From: Herman Rubin on 24 May 2010 13:49
On 2010-05-23, Vachel <liangjuntu(a)gmail.com> wrote:
> suppos matrix A = X-GSF' , and J = (||A||F ) 2 = tr(AA*) is the square
> of A's Frobenius norm. now how to calculate the derivative of J
> respect to S?

> because J = tr(AA*), and d(J)/d(A) = 2A , can i calculate it like the
> following?
> d(J)/d(S) = [d(J)/d(A)] [d(A)/d(S)] ? it seems not right.
> how to solve this problem?
> is there any books or articles on this subject?
> any suggestions can help!
> thanks for anything useful!

In general it is necessary to use differentials. The
differential of J is tr(dA*A')+tr(A*dA')=2tr(A'*dA).
Now dA=-G*dS*F', so we get

dJ=-2tr(A'*G*dS*F') = -2tr(F'*A'*G*dS),

which shows how to get the derivative of J with
respect to any element of S.

--
This address is for information only. I do not claim that these views
are those of the Statistics Department or of Purdue University.
Herman Rubin, Department of Statistics, Purdue University
hrubin(a)stat.purdue.edu Phone: (765)494-6054 FAX: (765)494-0558
From: Ronald Bruck on 24 May 2010 16:48
In article
<cc42f3a6-ecef-4f1d-a42c-d034bf5c56d1(a)23g2000pre.googlegroups.com>,
Vachel <liangjuntu(a)gmail.com> wrote:

> suppos matrix A = X-GSF' , and J = (||A||F ) 2 = tr(AA*) is the square
> of A's Frobenius norm. now how to calculate the derivative of J
> respect to S?
>
> because J = tr(AA*), and d(J)/d(A) = 2A , can i calculate it like the
> following?
> d(J)/d(S) = [d(J)/d(A)] [d(A)/d(S)] ? it seems not right.
> how to solve this problem?
> is there any books or articles on this subject?
> any suggestions can help!
> thanks for anything useful!

How about from the DEFINITION? Compute

tr ((A+h)(A*+h*)) = tr(AA*) + 2 tr (A*h) + tr (hh*)

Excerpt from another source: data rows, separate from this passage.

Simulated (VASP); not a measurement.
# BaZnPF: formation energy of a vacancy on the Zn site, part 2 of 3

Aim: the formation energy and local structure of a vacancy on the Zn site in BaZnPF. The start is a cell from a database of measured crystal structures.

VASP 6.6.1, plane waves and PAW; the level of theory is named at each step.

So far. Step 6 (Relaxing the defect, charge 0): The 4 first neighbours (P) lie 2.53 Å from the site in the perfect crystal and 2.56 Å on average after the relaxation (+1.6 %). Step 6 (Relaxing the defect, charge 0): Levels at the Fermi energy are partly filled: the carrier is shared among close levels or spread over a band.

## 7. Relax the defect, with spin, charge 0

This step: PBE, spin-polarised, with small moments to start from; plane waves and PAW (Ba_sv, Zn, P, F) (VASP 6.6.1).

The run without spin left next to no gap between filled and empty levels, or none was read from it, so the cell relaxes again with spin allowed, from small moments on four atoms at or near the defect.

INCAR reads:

which is the classical (base point) + (linear) + (superlinear).

Then use the chain rule. Herman Rudin does it for you in another post.

*****************

I remember Arnie Liulevicius, (too) many years ago in a global analysis
class at the U of Chicago, complaining how many students knew the
abstract definition of the derivative, knew all the theory, could toss
Hom(E, Hom(E, F)) around with the best of them, but couldn't COMPUTE a
derivative worth a damn. I guess it's still true.

-- Ron Bruck
From: Ronald Bruck on 24 May 2010 18:29
In article <240520101348089359%bruck(a)math.usc.edu>, Ronald Bruck
<bruck(a)math.usc.edu> wrote:

> In article
> <cc42f3a6-ecef-4f1d-a42c-d034bf5c56d1(a)23g2000pre.googlegroups.com>,
> Vachel <liangjuntu(a)gmail.com> wrote:
>
> > suppos matrix A = X-GSF' , and J = (||A||F ) 2 = tr(AA*) is the square
> > of A's Frobenius norm. now how to calculate the derivative of J
> > respect to S?
> >
> > because J = tr(AA*), and d(J)/d(A) = 2A , can i calculate it like the
> > following?
> > d(J)/d(S) = [d(J)/d(A)] [d(A)/d(S)] ? it seems not right.
> > how to solve this problem?
> > is there any books or articles on this subject?
> > any suggestions can help!
> > thanks for anything useful!
>
> How about from the DEFINITION? Compute
>
> tr ((A+h)(A*+h*)) = tr(AA*) + 2 tr (A*h) + tr (hh*)
>
> which is the classical (base point) + (linear) + (superlinear).
>
> Then use the chain rule. Herman Rudin does it for you in another post.

Oops--mea culpa! We have

tr ((A+h)(A*+h*)) = tr (AA* + Ah* + A*h + hh*)
= tr (AA*) + tr (hA* + A*h) + hh*

and h |--> tr (hA* + A*h) is linear.

-- Ron Bruck
From: Vachel on 25 May 2010 09:24
On May 25, 6:29 am, Ronald Bruck <br...(a)math.usc.edu> wrote:
> In article <240520101348089359%br...(a)math.usc.edu>, Ronald Bruck
>
>
>
>
>
> <br...(a)math.usc.edu> wrote:
> > In article
> > <cc42f3a6-ecef-4f1d-a42c-d034bf5c5...(a)23g2000pre.googlegroups.com>,
> > Vachel <liangju...(a)gmail.com> wrote:
>
> > > suppos matrix A = X-GSF' , and J = (||A||F ) 2 = tr(AA*) is the square
> > > of A's Frobenius norm. now how to calculate the derivative of J
> > > respect to S?
>
> > > because J = tr(AA*), and d(J)/d(A) = 2A , can i calculate it like the
> > > following?
> > > d(J)/d(S) = [d(J)/d(A)] [d(A)/d(S)] ? it seems not right.
> > > how to solve this problem?
> > > is there any books or articles on this subject?
> > > any suggestions can help!
> > > thanks for anything useful!
>
> > How about from the DEFINITION?  Compute
>
> >    tr ((A+h)(A*+h*)) = tr(AA*) + 2 tr (A*h) + tr (hh*)
>
> > which is the classical (base point) + (linear) + (superlinear).
>
> > Then use the chain rule.  Herman Rudin does it for you in another post.
>
> Oops--mea culpa!  We have
>
>     tr ((A+h)(A*+h*)) = tr (AA* + Ah* + A*h + hh*)
>       = tr (AA*) + tr (hA* + A*h) +hh*
>
> and h |--> tr (hA* + A*h) is linear.
>
> -- Ron Bruck

thanks Ron
where can i find some materials about the classical (base point) +
(linear) + (superlinear) ?
cause i don't know how to use the chain rule.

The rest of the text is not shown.